Trusteer says Zeus' arrival as number two malware threat direct result of May source code leaks

As reported last week, Fortinet's senior security strategist Derek Manky said that the surge in Zeus activity comes as no surprise, given the botnet's popularity and the fact that its source code was hacked, as well as leaked, in May of this year.

That analysis has been confirmed by Amit Klein, Trusteer's CTO, who said that his research team reported in the spring of this year that the Zeus source code had effectively been cracked and shared between cybercriminals – meaning that a rise in the usage of the malware by darker elements of the internet was inevitable.

“The rise of Zeus’ popularity as a means of extracting money from internet users is one of the reasons we constantly monitor it – and other forms of malware – to prevent them from executing. This is essential since 24 million internet users depend on our free Rapport compact software agent to protect them”, he said.

“Ever since Zeus first appeared back in late 2006 we have been monitoring its evolution, which has been mainly via malware email campaigns. Because the malware can be updated and modified, there are now a great many variants, some of which are quite different in their approach to extract money from users than the earlier versions of the malware”, he added.
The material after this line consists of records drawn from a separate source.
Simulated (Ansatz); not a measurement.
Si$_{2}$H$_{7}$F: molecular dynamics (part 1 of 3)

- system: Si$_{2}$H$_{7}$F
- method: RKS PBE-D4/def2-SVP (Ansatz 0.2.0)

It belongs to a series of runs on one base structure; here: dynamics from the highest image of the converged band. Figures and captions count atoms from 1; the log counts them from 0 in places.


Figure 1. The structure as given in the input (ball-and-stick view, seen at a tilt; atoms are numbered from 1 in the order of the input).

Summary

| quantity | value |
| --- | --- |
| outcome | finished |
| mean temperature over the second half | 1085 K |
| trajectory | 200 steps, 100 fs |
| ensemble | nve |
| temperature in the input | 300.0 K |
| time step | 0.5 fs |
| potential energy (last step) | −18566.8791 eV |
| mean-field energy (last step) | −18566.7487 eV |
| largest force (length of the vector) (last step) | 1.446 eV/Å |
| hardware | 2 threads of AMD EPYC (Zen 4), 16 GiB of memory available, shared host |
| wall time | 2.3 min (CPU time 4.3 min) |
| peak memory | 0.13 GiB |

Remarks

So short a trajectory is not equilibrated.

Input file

Klein went on to say that, regardless of the way the Zeus code has been modified, its primary aim is to gain access to an internet users' bank account or similar online financial services and generate unauthorised transfers to third-party accounts from where the money disappears into the fraudster's coffers.

“The web browser is now a primary battleground for fending off attacks that threaten online banking, e-commerce, personal privacy, and even corporate computer networks, so that’s where we continue to focus our efforts when it comes to thwarting financial criminals”, he explained.